It is the nation’s longest continuously marked footpath and was designed, constructed and marked in the 1920s and 1930s by volunteer hiking groups brought together by the Appalachian Trail Conservancy (ATC). Hurricanes, highway construction and World War II interrupted these efforts until 1951 when all sections were open and marked for hikers. The National Park Service maintains a protective corridor along the AT and 3 to 4 million people use the trail every year.

The portion of the AT that we hiked was from Neels Gap to Tesnatee Gap, a total of 5.5 miles. At Neels Gap is Mountain Crossings in the Walasi-Yi Center, a full service outfitter, gift shop and small grocery store. It contains the only building that the AT goes through. There is also a hostel there available on a first-come first-served basis. This day hike is considered to be “moderate,” with some elevation changes and climbs up to 3,942 feet. After checking out the gift shop, we began our hike. The weather started out on the cool side; however, we knew it would get warm, so we dressed in layers. After climbing some rocky switchbacks, we came to a gorgeous view of Blood Mountain. From here, the trail took us through the Raven Cliffs Wilderness Area.

From Bull Gap, a rocky climb leads to Levelland Mountain, where we could see the Georgia piedmont. After fueling up on trail mix and fruit, we descended through mountain laurel and rhododendron and then back up to Wolf Laurel Top. At Cowrock Mountain, we had another great view of the fall foliage on Cowrock Ridge. We never tired of the views. Between the three of us, we took hundreds of photographs. After leaving the Raven Cliffs Wilderness area, we continued to our destination at Tesnatee Gap. We had left a vehicle here in the morning so we would not have to do a round trip.

Our evenings were spent at the Hiker Hostel in Dahlonega, Ga., run by Joshua and Leigh Saint. The hostel is actually a beautiful log cabin with three floors, three bunk rooms that accommodate four people and are $17 a person, or two private rooms that are $40 for the double. These fees include a delicious full breakfast. There is a small kitchen downstairs and laundry facilities. They also offer shuttle services to the various trailheads. Their website is

We decided to have our dinners in the lovely town of Dahlonega, just about six miles south of the hostel. There are a lot of nice shops around the square and many restaurants to choose from. Dahlonega is where America’s first gold rush occurred in the early 1800s.

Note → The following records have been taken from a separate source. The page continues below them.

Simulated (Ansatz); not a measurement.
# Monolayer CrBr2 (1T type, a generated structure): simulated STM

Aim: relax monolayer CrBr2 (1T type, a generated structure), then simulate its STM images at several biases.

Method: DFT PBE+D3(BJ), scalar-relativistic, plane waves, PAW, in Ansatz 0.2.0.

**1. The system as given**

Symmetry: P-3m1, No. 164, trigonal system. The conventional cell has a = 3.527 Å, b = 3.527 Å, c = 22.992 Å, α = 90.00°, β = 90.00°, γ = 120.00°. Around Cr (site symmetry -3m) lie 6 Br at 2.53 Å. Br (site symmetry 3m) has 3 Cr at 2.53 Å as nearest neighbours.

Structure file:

Our second day, we did a day hike in the Raven Cliffs Wilderness area, just south of the AT. This five-mile roundtrip hike is also considered moderate and goes alongside the Dodd Creek with numerous waterfalls. The waterfalls range from 12 to 25 to 50 feet. The most impressive, Raven Cliff Falls, is 50 feet and is at the end of the trail. It comes out of a huge vertical split in the cliff. From here you can climb up to the right side of the rock outcropping to the cliff top where there is another cascade. It is rather dangerous and we decided not to attempt it.

Our third day was spent doing some sightseeing in Nacoochee Village and Helen, Ga. Helen is a Bavarian-themed tourist town. River rafting and tubing are popular along the Chattahoochee River. In Nacoochee Village, there is a historic grist mill powered by the river, a coffee shop and antique shops. Some of the best trout fishing in north Georgia can be found in this area also.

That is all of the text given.